Part 5
In the early 1970’s when I was teaching 6th grade, I was invited to one of my student’s house for dinner with her family. This was a very close knit family. They had a big house, with a pool table and ping pong table in their basement, and a number of musical instruments that various members of their household played. I stayed at their house until 12:30 a.m. playing games and music with the family. I would be invited to their house a number of times that year. The warmth and welcomeness of all the family members, from parents to kids, was incredible. I should have been happy when I got home, but I wasn’t. I was somewhat depressed. I thought about my own family and how though we lived together, we didn’t have that kind of warmth. My parents didn’t get along all of the time, We rarely sat and did things together. I remember calling up my sister Leslie after one of my visits and telling her how I felt and how I wish we had had that kind of family. Her reply was that someday I would, with my own kids and family. It was somewhat consoling but I was still sad about what I had missed.

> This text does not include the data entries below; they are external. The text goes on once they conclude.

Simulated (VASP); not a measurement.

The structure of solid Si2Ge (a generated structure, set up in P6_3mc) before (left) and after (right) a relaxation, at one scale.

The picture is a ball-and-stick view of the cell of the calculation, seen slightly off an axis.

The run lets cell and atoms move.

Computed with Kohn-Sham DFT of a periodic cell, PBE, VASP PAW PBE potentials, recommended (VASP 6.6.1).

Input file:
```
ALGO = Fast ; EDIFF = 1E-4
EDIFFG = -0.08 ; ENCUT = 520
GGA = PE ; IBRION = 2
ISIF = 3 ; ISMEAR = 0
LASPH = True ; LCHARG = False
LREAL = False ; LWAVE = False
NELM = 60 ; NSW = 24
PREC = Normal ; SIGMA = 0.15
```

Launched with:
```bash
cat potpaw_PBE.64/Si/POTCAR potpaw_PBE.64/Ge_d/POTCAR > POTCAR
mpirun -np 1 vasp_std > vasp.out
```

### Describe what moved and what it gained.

I did grow up and have the close family that I wanted. My wife, my son, my sisters and their families have become that family that I missed having. I feel for my brother Franz and what he missed, never knowing his father; his mother dying when he was so young; the family that he could have been part of living an ocean away not even knowing whether he existed or not. He, too, had to wait for his own wife, children and grandchildren, his second wife and her children and grandchildren and now us to have a family that we all should belong to. In addition to when I met my wife and when David was born, Franz’s meeting with our family was one of the coolest things that I’ve ever been part of.